March 21, 2016 -- Whether the City ever gets its day in court in its David versus Goliath legal battle against the United States of America over Santa Monica Airport is now in the hands of the three judges of the 9th Circuit Court of Appeals.

The Pasadena court, which heard arguments from attorneys on both sides in the dispute earlier this month, now is deciding whether Santa Monica's time to sue has expired.

Attorney Deanne E. Maynard, representing the City, told the judges during a hearing March 11 that a U.S. District Court was wrong on two key points when it applied a federal 12-year statute of limitations to the City's 2013 lawsuit seeking local control over the airport property ("City Hall Sues FAA Over Future of Santa Monica Airport," November 1, 2013).

First, she said, Santa Monica had no way of knowing in 1948 that the agreement formalizing the federal goverment's lease on the airport property – called an “instrument of tranfer” – could some day erupt in a legal dispute over the property and the need for Santa Monica to sue the government to re-establish title to property it originally owned.

Although the City agreed in 1948 to operate the airport “in perpetuity,” the transfer document doesn't even hint that the federal government might someday lay claim to title of the property if the city failed to live up to its commitment, she said.

“All it says is that the United States can revert the property interests it transfers to the City if it determines there's a violation of the terms of that agreement,” Maynard said.

“There's no way that the language of that agreement put the City on notice in 1948 that it needed to challenge the claim the United States is making now.”

The first time the U.S. government invoked the “reverter” clause in the transfer document was in 2008, when the Federal Aviation Administration in a “show cause notice” informed the City that “if you don't keep operating the airport, we're going to take the land,” Maynard told the court.

Santa Monica contends the clock on the 12-year period in which to sue the federal government should have started in 2008 when the FAA issued the show cause notice, she said.

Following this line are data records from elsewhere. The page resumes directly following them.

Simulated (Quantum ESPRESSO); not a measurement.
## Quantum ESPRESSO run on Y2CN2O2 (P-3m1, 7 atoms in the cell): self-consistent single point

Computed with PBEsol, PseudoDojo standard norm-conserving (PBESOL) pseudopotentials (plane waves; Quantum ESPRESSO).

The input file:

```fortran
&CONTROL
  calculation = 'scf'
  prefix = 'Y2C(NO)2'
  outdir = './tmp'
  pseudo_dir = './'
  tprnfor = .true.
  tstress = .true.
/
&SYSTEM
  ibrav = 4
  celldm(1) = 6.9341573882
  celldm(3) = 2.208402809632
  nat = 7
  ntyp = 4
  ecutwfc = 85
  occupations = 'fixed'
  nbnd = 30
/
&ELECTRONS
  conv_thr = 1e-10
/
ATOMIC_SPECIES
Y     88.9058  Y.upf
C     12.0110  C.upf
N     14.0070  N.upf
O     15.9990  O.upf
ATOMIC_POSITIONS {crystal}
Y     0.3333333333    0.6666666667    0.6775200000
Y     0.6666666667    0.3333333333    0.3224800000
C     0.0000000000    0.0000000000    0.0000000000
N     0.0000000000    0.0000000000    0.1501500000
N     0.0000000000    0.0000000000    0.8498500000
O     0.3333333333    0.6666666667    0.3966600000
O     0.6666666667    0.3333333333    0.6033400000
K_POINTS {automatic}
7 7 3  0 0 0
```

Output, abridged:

“In any event, the United States abandoned any such claim in the 1984 settlement agreement,” which came after a City resolution in 1981 announced its intent to close the airport when feasible," Maynard said.

That settlement resulted in “a plan by which the City would operate the airport until July 1, 2015,” said Maynard.

The plan was supported in writing by an FAA director's decision that “found as fact that after July 1, 2015, operation of the land was a local land-use matter,” Maynard said.

Judge Richard Paez said the transfer document itself “could be interpreted to say the City long ago had notice of the government's position, or that the reverter clause itself put the City on notice.”

Maynard said the transfer agreement referred only to the title of property the FAA was transfering to the City in 1948, but “the title of the land was not transferred.”

“The title of the land has always been with the City,” she said.

Santa Monica has known since 1948 that the federal government has had a keen interest in operating the property as an airport and that a legal “cloud” has existed over the property's title since then, said Alicia Klein, an attorney for the United States.

Klein sought to focus the argument on the issue of the statute of limitations and not on the merits of the City's lawsuit.

But Judge Jacqueline Nguyen asked her how the United States can claim the right “to reposs the land in perpetuity when it didn't own the land in the first place?”

“I will answer your honor's question, but I should emphasis I want to distinguish the notice issue to this response, which pertains to the merits, not the notice,” said Klien.

She said the FAA transferred more than $1 million of improvements to the City “with no payment by the City,” said Klein ("FAA Rules Santa Monica Airport Must Stay Open," December 7, 2015).

“The consideration was the acceptance of certain restrictive convenants that run with the land, and that the land will be used for airport purposes. 'Run with the land' means in perpetuity,” she said.

Maynard is hoping the court does indeed take the merits of the City's lawsuit into consideration in rendering its ruling on the district court's dismissal.

“To the extent that the notice question is instricably intertwined with the merits, that too, is a basis” to send the case back to the district court, said Maynard.